Search code examples
pythonnumpymultidimensional-arrayscipymodel-fitting

Numpy Polyfit or any fitting to X and Y multidimensional arrays


I have two large multidimensional arrays: Y carries three measurements of half a million objects (e.g. shape=(500000,3)) and X has same shape, but contains position of Y measurements.

At first, I would like for each row, containing an object, to fit a polynomial equation. I know that iterating over arrays are quite slow, but what I'm doing for the moment is:

fit = array([polyfit(X[i],Y[i],deg) for i in xrange(obs.shape[0])])
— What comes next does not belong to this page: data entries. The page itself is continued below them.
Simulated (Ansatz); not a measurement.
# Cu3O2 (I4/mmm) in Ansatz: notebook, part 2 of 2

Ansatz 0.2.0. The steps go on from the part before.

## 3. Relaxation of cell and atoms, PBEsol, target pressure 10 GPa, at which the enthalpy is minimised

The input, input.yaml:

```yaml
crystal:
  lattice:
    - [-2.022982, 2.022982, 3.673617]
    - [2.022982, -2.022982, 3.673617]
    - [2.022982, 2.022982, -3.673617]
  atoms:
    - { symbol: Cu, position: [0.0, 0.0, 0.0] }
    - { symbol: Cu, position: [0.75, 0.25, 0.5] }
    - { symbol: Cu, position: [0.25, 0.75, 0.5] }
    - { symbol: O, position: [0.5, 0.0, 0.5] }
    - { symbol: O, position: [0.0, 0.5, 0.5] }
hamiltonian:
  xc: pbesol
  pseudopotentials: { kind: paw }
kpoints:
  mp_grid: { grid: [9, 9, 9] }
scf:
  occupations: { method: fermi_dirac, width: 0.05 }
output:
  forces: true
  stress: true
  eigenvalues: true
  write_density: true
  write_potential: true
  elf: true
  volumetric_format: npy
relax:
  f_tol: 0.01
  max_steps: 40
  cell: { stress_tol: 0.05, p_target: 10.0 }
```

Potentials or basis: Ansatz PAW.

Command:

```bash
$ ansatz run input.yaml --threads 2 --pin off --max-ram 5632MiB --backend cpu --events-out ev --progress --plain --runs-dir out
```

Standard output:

My question is: is there any possibility of fitting each row of both arrays without explicitly iterating over them?


Solution

  • It is possible to do so without iterate along the first axis. However, your second axis is rather short (being just 3), you can really fit no more than 2 coefficients.

    In [67]:
    
    import numpy as np
    import scipy.optimize as so
    
    In [68]:
    
    def MD_ployError(p, x, y):
        '''if x has the shape of (n,m), y must be (n,m), p must be (n*p, ), where p is degree'''
        #d is no. of degree
        p_rshp=p.reshape((x.shape[0], -1))
        f=y*1.
        for i in range(p_rshp.shape[1]):
            f-=p_rshp[:,i][:,np.newaxis]*(x**i)
        return (f**2).sum()
    
    In [69]:
    
    X=np.random.random((100, 6))
    Y=4+2*X+3*X*X
    P=(np.zeros((100,3))+[1,1,1]).ravel()
    
    In [70]:
    
    MD_ployError(P, X, Y)
    
    Out[70]:
    11012.2067606684
    
    In [71]:
    
    R=so.fmin_slsqp(MD_ployError, P, args=(X, Y))
    Iteration limit exceeded    (Exit mode 9) #you can increase iteration limit, but the result is already good enough.
                Current function value: 0.00243784856039
                Iterations: 101
                Function evaluations: 30590
                Gradient evaluations: 101
    
    In [72]:
    
    R.reshape((100, -1))
    
    Out[72]:
    array([[ 3.94488512,  2.25402422,  2.74773571],
           [ 4.00474864,  1.97966551,  3.02010015],
           [ 3.99919559,  2.0032741 ,  2.99753804],
    ..............................................)